Two Cheers for Singing The News
Here are two reasons why you should support Singing The News.
Imagine you’re an architect witnessing the birth of a new technology which allows untrained individuals to design their own houses and offices, providing they follow a pre-existing template. In such circumstances, architecture, which had been both functional and aesthetic, would be bereft of much of its everyday, functional aspect. Which leaves the aesthetic. That is, if there is less demand for architects to perform the merely functional, so they would need to pay more attention to the aesthetic in order to maintain their usefulness to society. Ditto journalism. As more information now comes directly to one individual from another – neither of them journalists, journalism can no longer rely on its merely functional aspect. Like architecture, journalism has lived until now on the cusp of the functional and the aesthetic. Moreover, as in the hypothetical case of architecture, journalism’s real predicament means it must now look more towards its other aspect – the aesthetic – in order to continue to play a social role.

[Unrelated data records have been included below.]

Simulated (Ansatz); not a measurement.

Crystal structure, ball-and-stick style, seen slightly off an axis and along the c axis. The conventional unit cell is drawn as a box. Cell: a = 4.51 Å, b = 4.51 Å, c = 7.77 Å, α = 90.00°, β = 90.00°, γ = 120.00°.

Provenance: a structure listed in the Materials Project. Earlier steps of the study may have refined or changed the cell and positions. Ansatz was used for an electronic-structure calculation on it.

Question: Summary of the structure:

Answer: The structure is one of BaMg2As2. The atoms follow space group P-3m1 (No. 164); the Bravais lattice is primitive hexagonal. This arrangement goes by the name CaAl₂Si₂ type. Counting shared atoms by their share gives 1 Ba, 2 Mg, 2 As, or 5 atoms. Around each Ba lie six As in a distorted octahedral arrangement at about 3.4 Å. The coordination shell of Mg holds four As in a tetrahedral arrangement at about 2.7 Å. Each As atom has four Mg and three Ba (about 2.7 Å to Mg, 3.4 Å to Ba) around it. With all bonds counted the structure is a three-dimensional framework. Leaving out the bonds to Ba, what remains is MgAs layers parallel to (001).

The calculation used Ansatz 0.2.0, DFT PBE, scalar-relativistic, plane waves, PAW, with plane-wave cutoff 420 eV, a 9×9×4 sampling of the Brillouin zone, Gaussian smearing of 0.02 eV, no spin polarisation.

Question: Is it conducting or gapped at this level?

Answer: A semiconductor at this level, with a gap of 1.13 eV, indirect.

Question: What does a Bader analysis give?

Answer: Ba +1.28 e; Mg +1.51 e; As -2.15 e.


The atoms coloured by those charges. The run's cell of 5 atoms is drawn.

Historically, besides containing information and referring to the aesthetic, journalism has also covered two other spheres: politics and ethics; and, in turn, these spheres have been constituent elements in the formation of journalism. But now there is no politics to speak of; only the shadow play of the Westminster village. And ethics, having been asked to take the social weight which politics used to carry, has itself become a casualty of the death of politics. That is, the inter-personalisation of the political, which is itself antithetical to politics, has been carried over into the adjoining sphere of ethics, where it has had a similarly corrosive effect. A parallel process of inter-personalisation has also been at work upon the aesthetic; yet in this sphere especially, there seems to be wider recognition that the kind of culture which ensues, is grossly inadequate. Perhaps ‘recognition’ is putting it too strongly, since it is hardly articulated in these terms. Nonetheless there is a widespread sense that what is, is not enough. This is expressed in a variety of ways, ranging from the restless quest for the next Bling thing, to the young woman taking the veil in search of something bigger than the strictly personal. But this is where the aesthetic – tending towards the sublime but also rooted in the secular – should be able to intervene on a daily basis. It has the capacity – indeed, it only realises itself in the actualisation of this capacity – to represent the trajectory between what is particular and what we have in common. Thus the spine of the aesthetic is also the backbone of the public. Moreover, in its particular rendition of the commons, the aesthetic can hold up a new prospect of the public; but it has to be seen to do this in regard to what’s happening to human beings every day. And this is the point where the aesthetic turn in journalism – for the sake of journalism, also turns into a public role, i.e. the role in the re-constitution of the public, which only journalism can play; but even journalism will only be in a position to play this role if it looks more towards its own aesthetic aspect.